If it works in curl but not the browser, check CORS headers (Lesson sec-04). If curl also fails, the problem is in steps 1–5 above.

🧠 Quick check

1. In the client-server model, who initiates the conversation?

Clients initiate; servers wait and respond. That one-directional default is exactly what WebSockets (Lesson 09) loosen for real-time use.

2. DNS exists to:

DNS is the internet's phone book: name → IP. It's heavily cached because it sits on the critical path of the first request.

3. Why is the first request to a fresh host slower than later ones?

Steps 1–3 (DNS + TCP + TLS) are one-time per connection. A kept-alive connection jumps straight to the HTTP request, so subsequent calls are much faster.

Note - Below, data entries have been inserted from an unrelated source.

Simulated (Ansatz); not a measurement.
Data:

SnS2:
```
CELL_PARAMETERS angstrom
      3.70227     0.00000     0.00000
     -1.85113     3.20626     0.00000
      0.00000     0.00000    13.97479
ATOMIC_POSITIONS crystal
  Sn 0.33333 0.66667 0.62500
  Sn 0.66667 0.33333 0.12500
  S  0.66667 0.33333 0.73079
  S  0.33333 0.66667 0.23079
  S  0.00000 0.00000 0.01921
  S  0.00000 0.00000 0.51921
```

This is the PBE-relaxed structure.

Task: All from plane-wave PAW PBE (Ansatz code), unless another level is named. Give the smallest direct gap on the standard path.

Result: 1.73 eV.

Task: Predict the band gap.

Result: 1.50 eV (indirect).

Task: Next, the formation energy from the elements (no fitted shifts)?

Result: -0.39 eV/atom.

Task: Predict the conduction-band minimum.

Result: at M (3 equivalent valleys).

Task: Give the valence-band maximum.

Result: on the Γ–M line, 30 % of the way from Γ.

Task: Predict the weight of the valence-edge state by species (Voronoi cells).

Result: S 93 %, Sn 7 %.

✍️ Drill: the classic "type a URL" question

Give a 60-second answer to "what happens when you type https://example.com and hit Enter?" that an interviewer would rate senior. Try before opening.

Model answer: "First the browser resolves example.com to an IP via DNS, usually from cache since DNS is on the critical path. It opens a TCP connection to that IP on port 443, then runs the TLS handshake to encrypt the channel. Now it sends an HTTP GET for /. The server authenticates if needed, gathers data, and returns a status, headers, and body. The browser renders it — and crucially, steps 1–3 are one-time setup, so the network round trips dominate latency and I'd reuse the connection for follow-up requests." Bonus: mention caching/CDN to cut the propagation delay (Lesson 04).

Rubric: ✓ DNS → TCP → TLS → HTTP → server → render, in order ✓ notes setup is one-time / connection reuse ✓ ties in latency or caching. Hitting the connections, not just the list, is the senior signal.

Key takeaways

The Web is client-server: clients request, servers respond.
A URL = scheme · host · port · path · query — host:port is the socket.
DNS maps names → IPs and is heavily cached because it's on the critical path.
A request's lifecycle: DNS → TCP → TLS → HTTP → server work → response/render; the first three are one-time setup.
An API call uses the same machinery — just JSON instead of HTML.